Yesterday, the UK government announced that students from the EU will no longer be eligible for home fee status or student loans from the 2021/22 academic year as a result of Brexit.

In a statement, the British government’s universities minister, Michelle Donelan, said that the change would apply to “undergraduate, postgraduate and advanced learner financial support from Student Finance England for courses starting in academic year 2021-22”.

Donelan said that the move would “not apply to Irish nationals living in the UK and Ireland whose right to study and to access benefits and services will be preserved on a reciprocal basis for UK and Irish nationals under the Common Travel Area arrangement”

In January, the government confirmed that existing fee arrangements would be maintained for the 2020/21 academic year but it remained unclear if they would be following Britain’s official withdrawal from the EU.

In a press statement at the time, Minister for Education Joe McHugh said that he was “determined” that the move “should grow and serve to remind us all of our shared respect and understanding”.

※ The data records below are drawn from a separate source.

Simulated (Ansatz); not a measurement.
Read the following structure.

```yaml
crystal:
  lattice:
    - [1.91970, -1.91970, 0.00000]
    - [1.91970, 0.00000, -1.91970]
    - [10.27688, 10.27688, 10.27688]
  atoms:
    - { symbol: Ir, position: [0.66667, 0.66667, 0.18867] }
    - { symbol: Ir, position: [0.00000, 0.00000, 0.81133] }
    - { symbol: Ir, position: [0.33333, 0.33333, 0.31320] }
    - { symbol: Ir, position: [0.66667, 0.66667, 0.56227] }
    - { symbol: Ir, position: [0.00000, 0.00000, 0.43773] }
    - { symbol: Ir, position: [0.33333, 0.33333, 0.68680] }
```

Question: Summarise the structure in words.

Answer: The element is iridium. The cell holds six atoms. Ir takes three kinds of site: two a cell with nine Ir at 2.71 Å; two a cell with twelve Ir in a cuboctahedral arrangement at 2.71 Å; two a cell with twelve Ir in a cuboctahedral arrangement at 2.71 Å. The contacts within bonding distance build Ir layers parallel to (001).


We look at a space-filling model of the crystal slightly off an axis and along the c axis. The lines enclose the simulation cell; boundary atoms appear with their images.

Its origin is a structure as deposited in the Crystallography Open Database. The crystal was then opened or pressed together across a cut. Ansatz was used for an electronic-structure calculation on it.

“I can assure prospective students from Britain and Northern Ireland that their contribution to our higher education institutions will always be very welcome”, he added.

In April 2019, speaking at the Scholars’ Dinner, Provost Patrick Prendergast expressed concerns about Brexit and how it affects Trinity’s relationship with the UK, calling it a “highly regrettable situation”.

He added that “universities don’t operate in isolation and they never did … politics has [sic] always affected academia”.